Tenth Circuit Sides With Government on Intermountain Issue

Post by
May 31, 2011

The Tenth Circuit, after a long period of deliberation, has reversed the Tax Court in Salman Ranch.  (Opinion linked here.)  This now makes the score 3-2 in favor of the government in the series of appeals that have spread to most circuits.  See our original report here.

The Tenth Circuit’s opinion closely tracks the reasoning of the Federal Circuit in Grapevine.  The court first looked at the Supreme Court’s decision in Colony and concluded that it should not be read as holding that the statute unambiguously supports the taxpayer’s position.  (The Tenth Circuit did note its disagreement with the Seventh Circuit’s conclusion in Beard that the statute unambiguously resolves the issue in the government’s favor.)   Having found that Colony was not an obstacle to the issuance of valid Treasury regulations, the court proceeded to apply the Chevron test to the regulations and, like the Federal Circuit, ruled that the regulations surmounted the relatively low bar of being a reasonable interpretation of the statute.  The Tenth Circuit stated:  “Although we are not convinced the IRS’s interpretation is the only permissible one or even the one we would have adopted if addressing this question afresh, we are satisfied that it is a ‘permissible construction’ within the mandate of Chevron.” 

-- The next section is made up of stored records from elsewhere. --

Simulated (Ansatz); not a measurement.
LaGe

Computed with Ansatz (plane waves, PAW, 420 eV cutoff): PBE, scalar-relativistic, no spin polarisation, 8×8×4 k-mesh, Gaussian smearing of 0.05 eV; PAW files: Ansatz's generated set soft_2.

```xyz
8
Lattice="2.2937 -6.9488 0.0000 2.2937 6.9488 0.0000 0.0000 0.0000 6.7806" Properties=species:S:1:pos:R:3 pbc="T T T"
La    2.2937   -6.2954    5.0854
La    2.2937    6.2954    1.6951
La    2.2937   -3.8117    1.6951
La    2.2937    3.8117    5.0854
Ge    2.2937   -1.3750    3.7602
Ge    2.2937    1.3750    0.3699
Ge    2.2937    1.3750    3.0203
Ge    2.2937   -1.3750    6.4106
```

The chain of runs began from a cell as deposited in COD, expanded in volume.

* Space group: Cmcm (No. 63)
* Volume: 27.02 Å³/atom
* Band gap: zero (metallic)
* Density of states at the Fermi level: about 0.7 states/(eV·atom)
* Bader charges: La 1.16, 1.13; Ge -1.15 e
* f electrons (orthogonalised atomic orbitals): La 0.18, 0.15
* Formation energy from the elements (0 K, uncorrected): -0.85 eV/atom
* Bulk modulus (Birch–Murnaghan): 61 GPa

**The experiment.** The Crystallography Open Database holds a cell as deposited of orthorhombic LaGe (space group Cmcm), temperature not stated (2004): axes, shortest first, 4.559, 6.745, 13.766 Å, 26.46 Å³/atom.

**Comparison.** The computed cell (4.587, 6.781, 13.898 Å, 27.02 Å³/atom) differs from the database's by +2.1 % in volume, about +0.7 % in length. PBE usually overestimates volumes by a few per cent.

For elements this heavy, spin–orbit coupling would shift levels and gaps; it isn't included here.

The Salman Ranch case presented one interesting wrinkle not found in the other Intermountain cases.  The Salman Ranch partnership had already prevailed on the identical issue in the Federal Circuit for a different tax year.  See Salman Ranch Ltd. v. Commissioner, 573 F.3d 1362 (Fed. Cir. 2009).  Ordinarily, that decision would have collateral estoppel effect in other litigation on the same issue between the same parties, and therefore it would have controlled the outcome in the Tenth Circuit.  The Tenth Circuit ruled, however, that there was no collateral estoppel effect because the “rules” had changed in the interim — because of the issuance of the new regulations.  The Federal Circuit had observed in Grapevine that the Chevron doctrine gives “regulatory agencies, not the courts, primary responsibility to interpret ambiguous statutory provisions.”  The Tenth Circuit’s decision goes that statement one better with respect to the power of agencies to make law, at least in this particular context.  It potentially gives regulatory agencies more power than even Congress to change the law, as Congress usually does not act retroactively when it enacts new legislation to overturn a court decision.  Without retroactive effect, new legislation would not destroy the collateral estoppel effect of a court decision.

If the taxpayer wishes to seek rehearing, the petition would be due on July 18.  By that time, the issues could be on their way to the Supreme Court because the government’s deadline for seeking certiorari in Home Concrete, the most advanced of these cases, is July 5.